J.K. Rowling will receive PEN free speech prize

The Harry Potter author will be presented the 2016 PEN/Allen Foundation Literary Service award May 16 at the literary and human rights group's annual gala in New York.

Dan Hallman/Invision/AP
In this Oct. 16, 2012, file photo 'Harry Potter' author J.K. Rowling poses for a photo at an appearance at The David H. Koch Theater in New York. Rowling will be given the PEN/Allen Foundation Literary Service Award.

For her work as a “fierce opponent of censorship” and an “advocate for women’s and girls’ rights," PEN America is awarding J.K. Rowling its prestigious free speech award.

The Harry Potter author will be presented the 2016 PEN/Allen Foundation Literary Service award May 16 at the literary and human rights group's annual gala in New York.

Ms. Rowling was chosen for her work advocating freedom of expression, as well as for her two charitable foundations: Volant, which works to alleviate poverty and social deprivation, especially among women and children, and Lumos, which helps institutionalized children return to family life.

"I'm deeply honored to receive this award and humbled that my work has been recognized as having moral value by an organization I so admire," Rowling told The Associated Press.

“I’ve long been a supporter of PEN, which does invaluable work on behalf of imprisoned writers and in defense of freedom of speech,” she added.

Rowling is known for using Twitter to stand up for equal rights and empowerment, reported Sarah Caspari in The Christian Science Monitor. Women's rights and "gay rights advocacy [have] been a common theme on her social media feed."

In fact, Rowling herself is a frequent target of censorship. She was named the most challenged author of the 21st century by the American Library Association in 2006. Her books, which feature a child wizard, are sometimes accused of promoting witchcraft and the occult.
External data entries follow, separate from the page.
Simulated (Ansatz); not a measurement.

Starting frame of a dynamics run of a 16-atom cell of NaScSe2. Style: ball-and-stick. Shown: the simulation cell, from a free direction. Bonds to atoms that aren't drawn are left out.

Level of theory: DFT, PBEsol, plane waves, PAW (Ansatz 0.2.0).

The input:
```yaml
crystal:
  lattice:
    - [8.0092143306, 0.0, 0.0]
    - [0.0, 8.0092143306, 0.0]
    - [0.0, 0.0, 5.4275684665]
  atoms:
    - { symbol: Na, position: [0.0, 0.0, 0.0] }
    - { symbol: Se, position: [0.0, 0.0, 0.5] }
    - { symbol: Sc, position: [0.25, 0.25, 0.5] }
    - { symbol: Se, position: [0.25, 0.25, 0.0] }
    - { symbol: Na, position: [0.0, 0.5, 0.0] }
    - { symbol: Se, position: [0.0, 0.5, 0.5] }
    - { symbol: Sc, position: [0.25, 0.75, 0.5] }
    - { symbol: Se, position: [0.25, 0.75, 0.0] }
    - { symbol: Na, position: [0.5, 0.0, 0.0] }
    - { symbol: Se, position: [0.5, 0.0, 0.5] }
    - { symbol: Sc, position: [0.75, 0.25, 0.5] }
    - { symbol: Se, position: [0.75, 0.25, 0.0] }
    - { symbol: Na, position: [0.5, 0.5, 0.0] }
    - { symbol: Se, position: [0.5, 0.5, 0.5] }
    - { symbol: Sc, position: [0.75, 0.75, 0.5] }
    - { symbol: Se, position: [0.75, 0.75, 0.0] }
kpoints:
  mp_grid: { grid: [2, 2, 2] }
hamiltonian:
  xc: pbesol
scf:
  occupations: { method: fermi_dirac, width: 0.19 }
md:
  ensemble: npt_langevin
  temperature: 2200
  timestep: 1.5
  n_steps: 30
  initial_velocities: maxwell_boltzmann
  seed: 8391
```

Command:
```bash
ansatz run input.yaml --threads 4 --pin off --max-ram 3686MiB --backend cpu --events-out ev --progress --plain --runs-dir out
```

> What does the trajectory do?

Rowling is a “frequent object of censorship”, and has “emerged as a vocal proponent of free expression and access to literature and ideas for children, as well as incarcerated people, the learning-disabled, and women and girls worldwide," PEN American President Andrew Solomon said in a statement.

"Through her writing, Rowling engenders imagination, empathy, humor, and a love of reading, along the way revealing moral choices that help us better understand ourselves," Mr. Solomon added. “Through their experiences with Rowling both on and off the page, countless children have learned not only the power of speaking their own minds, but also the critical importance of hearing others. A gifted storyteller, fierce opponent of censorship, advocate for women’s and girls’ rights, and staunch defender of access to education, Rowling uses all of the tools at her disposal to create a better and more just world for our children.”

This year, PEN is also honoring Hachette Book Group CEO Michael Pietsch, who last year joined an informal pledge to combat censorship of translated books in China.

Previous winners include Toni Morrison, Salman Rushdie, and Tom Stoppard. Last year, several authors withdrew from the gala and more than 150 signed an open letter of protest after PEN gave French satirical magazine Charlie Hebdo its annual Freedom of Expression Courage Award.